Correct parsers for bounded integral values

Mon Jul 21 15:56:46 UTC 2025

Thanks for the encouragement Rodrigo!  I'll follow the process and
hope to open a ticket soon.

Viktor Dukhovni (2025-Jul-21, excerpt):
> It is also fair to point out that once an Int or other bounded integral
> type is read, arithmetic with that type (addition, subtraction and
> multiplication) silently overflows.  And so silent overflow in `read`
> is not inconsistent with the type's semantics.

I see parsing as a boundary between an outside world (throwing text at
me) and an inside world, where I have programmed some algorithm.  As
programmer, it is my responsibility to ensure that the types are
chosen so that the algorithm works correctly, ideally on any accepted
input, i.e., I have to guarantee that no inadvertent overflow happens
in this inside world.  However, calculating away based on
misinterpreted input, will lead to invalid results.

Viktor Dukhovni (2025-Jul-21, excerpt):
> That said, if various middleware libraries hide overflows, because under
> the covers thay're using `read`, that could be a problem, so we do want
> the ecosystem at large to make sensible choices about when silent
> overflow may or may not be appropriate.  Perhaps that means having
> both wrapping and overflow-checked implementations available, and
> clear docs with each about its behaviour and the corresponding
> alternative.

I did not realise this clearly enough before, but have elaborated a
bit on Haskell-cafe [1].  We do have unbounded `read :: String ->
Integer` and silently overflowing `fromInteger :: Integer -> Word8`,
which can be combined if overflow is desired.  This follows the idea
to be explicit about dangerous things.  In addition, we have `read ::
String -> Word8` and company, which I'd like to fix.

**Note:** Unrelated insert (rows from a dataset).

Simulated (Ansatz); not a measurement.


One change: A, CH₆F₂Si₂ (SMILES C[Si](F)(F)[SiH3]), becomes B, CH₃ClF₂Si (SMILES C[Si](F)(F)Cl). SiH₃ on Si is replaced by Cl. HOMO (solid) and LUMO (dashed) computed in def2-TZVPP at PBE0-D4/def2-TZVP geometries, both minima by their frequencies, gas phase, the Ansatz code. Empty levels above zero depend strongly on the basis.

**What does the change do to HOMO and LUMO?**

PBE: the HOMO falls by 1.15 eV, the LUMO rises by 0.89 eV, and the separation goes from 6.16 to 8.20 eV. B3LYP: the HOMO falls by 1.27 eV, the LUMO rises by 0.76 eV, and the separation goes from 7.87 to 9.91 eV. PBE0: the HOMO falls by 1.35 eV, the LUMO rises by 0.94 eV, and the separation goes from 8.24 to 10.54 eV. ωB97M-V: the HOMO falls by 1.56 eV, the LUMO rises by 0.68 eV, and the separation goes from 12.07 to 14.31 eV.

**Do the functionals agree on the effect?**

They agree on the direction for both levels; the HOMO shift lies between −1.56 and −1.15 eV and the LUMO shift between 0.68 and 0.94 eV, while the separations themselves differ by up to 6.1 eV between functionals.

> A few of quick observations about [2]:

Thank you =)

>     - It disallows expliccit leading "+" (just like "read", but perhaps
>       that should be tolerated).

Yes, it probably should not be that strict.  For my own projects I
assumed it easier to make it more forgiving later, than the other way
round.  There really should be consensus on whether or not leading `+`
or `0` should be allowed.  But these are fixes to make towards the
end, I guess.

>     - It disallows multiple leading zeros, perhaps these should be
>       tolerated.
>
>     - It disallows "-0", perhaps these should be tolerated, as well
>       as "-0000", "-000001", ...  (With lazy ByteStrings, which might
>       never terminate, there is a generous, but sensible limit on
>       the number of leading zeros allowed).

I ruled this out because I wanted a simple guarantee for termination.
Your idea of “generous, but sensible” sounds compelling, the leading
`0`s can be cosumed in constant space, we need not keep them.

>     - One way to avoid difficulties with handling negative minBound is
>       to parse signed values via the corresponding unsigned type, which
>       can accommodate `-minBound` as a positive value, and then negate
>       the final result.  This makse possible sharing the low-level
>       digit-by-digit code between the positive and negative cases.

How do you mean?  I did not get this “accommodate `-minBound` as a
positive value” right, my initial approach to use

    char '-' >> negate <$> parseUnsigned (negate minBound)

fails, exactly because the negation of the lower bound may not be
(read: is usually not) within the upper bound, and thus wraps around,
e.g., incorrectly `negate (minBound :: Int8)` → `-128` due to the
upper bound of `127`.

Viktor Dukhovni (2025-Jul-21, excerpt):
> If parsing of Integer and Natual is also in scope […]

No, not at all.  I have no reservations against `read` for the
unbounded types.  That should be left alone.

Cheers
Stefan

[1]: https://mail.haskell.org/pipermail/haskell-cafe/2025-July/137162.html
[2]: https://github.com/s5k6/robust-int

--
Stefan Klinger, Ph.D. -- computer scientist              o/X
http://stefan-klinger.de                                 /\/
https://github.com/s5k6                                    \
I prefer receiving plain text messages, not exceeding 32kB.